Original Articles

Political and social polarization in Europe – by Shiraz Paracha

U.S. presidential candidates Hillary Clinton and Donald Trump (R) speak at campaign rallies in Westbury, New York, U.S., September 26, 2016 and Toledo, Ohio, U.S. September 21, 2016 in a combination of file photos. REUTERS/Carlos Barria/Jonathan Ernst/Files

 

U.S. presidential candidates Hillary Clinton and Donald Trump (R) speak at campaign rallies in Westbury, New York, U.S., September 26, 2016 and Toledo, Ohio, U.S. September 21, 2016 in a combination of file photos. REUTERS/Carlos Barria/Jonathan Ernst/Files

At the dawn of this century the Western world faces new challenges. Western dominated political and economic world order appears to be failing. There are questions about the finality of Western political thought, discourses and the Western way of life. These are big but dangerous questions and need to be addressed wisely. Global citizens wouldn’t want the repeat of the catastrophes that had happened in past centuries due to religious, racial and ideological differences.

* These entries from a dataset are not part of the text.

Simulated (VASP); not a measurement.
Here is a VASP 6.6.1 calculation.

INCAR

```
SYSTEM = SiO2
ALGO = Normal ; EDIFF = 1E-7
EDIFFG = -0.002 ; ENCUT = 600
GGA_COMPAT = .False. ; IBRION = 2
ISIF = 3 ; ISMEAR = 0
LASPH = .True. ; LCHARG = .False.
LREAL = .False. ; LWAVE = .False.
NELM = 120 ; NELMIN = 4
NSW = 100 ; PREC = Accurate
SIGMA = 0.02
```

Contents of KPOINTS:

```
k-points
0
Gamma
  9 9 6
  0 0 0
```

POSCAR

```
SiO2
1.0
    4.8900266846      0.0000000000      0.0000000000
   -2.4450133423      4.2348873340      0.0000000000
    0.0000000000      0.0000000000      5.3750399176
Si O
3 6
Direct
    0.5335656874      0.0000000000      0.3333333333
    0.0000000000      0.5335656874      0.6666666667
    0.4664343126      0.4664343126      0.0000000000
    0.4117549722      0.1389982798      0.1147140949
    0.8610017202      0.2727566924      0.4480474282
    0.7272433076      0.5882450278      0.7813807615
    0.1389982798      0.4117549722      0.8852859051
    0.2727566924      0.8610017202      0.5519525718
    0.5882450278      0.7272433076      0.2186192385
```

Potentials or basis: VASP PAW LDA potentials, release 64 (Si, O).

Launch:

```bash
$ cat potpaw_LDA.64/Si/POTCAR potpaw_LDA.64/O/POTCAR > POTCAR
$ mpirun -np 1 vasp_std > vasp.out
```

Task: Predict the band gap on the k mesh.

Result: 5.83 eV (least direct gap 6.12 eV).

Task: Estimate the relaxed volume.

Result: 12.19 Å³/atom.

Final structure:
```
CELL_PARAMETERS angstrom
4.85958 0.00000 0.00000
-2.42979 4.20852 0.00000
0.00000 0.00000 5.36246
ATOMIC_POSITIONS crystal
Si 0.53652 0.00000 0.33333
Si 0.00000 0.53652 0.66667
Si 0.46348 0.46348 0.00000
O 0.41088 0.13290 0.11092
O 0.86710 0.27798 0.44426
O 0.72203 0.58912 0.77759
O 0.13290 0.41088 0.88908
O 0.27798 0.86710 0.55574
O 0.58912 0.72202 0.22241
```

Many of the challenges the world faces today could be linked to Western policies and unnecessary military and political interventions in other states and cultures in the name of security, democratization and nation building. From one stand point it doesn’t look different from the “old good days” when “barbarians” had to be “civilized”. But military occupation and colonization don’t work in the era of globalization and multiculturalism. Social, political and economic dynamics have changed. Now non-Western cultures and people wouldn’t accept dictation and even sympathetic patronizing by the West therefore “us VS them” type of mindset and strategies are counterproductive.

Until the 20th Century Europeans fought among themselves for the control and exploitation of non-Western colonies. Even after the formal decolonization, Western countries tried to apply new ways of control. The United States took the leadership role in policing the world through financial institutions, international organizations and military means. Following the peaceful split of the Soviet Union, the U.S and its Western allies started direct military interventions in weak states for the control of natural resources and for protecting Western Geo-strategic interests.

In a globalized world interventionists and racist policies have directly hit Western societies in form of massive immigration waves, internal unrest and security threats. Increasing social and economic inequalities and insecurities, economic slowdown and aging populations together with changed social and cultural structures are some of the factors, which have caused waves of discontent and political polarization in many Western countries.

Feelings of guilt at the one hand and racial, intellectual and political superiority on the other are driving Western societies’ response to the new challenges–but in different directions.

In some ways, the political environment in the West is identical to the first and the second decades of the 20th Century when the war of ideas and ideologies had given birth to new political & economic systems but had also caused the two world wars.

Political polarization was at its peak during the latest U.S Presidential elections surrounding issues such as economy, immigration and religion. On the European continent this phenomenon is more visible because Europe is facing the direct consequences of the military interventions in Afghanistan, Iraq, Libya, Syria and other places. Europe is also home to large Muslim populations. Unlike the first generations of immigrants, the second and third generations of European Muslims are not timid or submissive. Following the Western led military interventions in Africa and the Middle East millions of refugees have also arrived in Europe. The fusion of different cultures and social and economic pressures are creating new debates and disputes in the West.

Right-wing parties and pressure groups in Europe are fanning fears. They are instrumental in creating a perception that refugees are negatively affecting the social and cultural fiber of Europe and thus are a threat to European values and the Western way of life.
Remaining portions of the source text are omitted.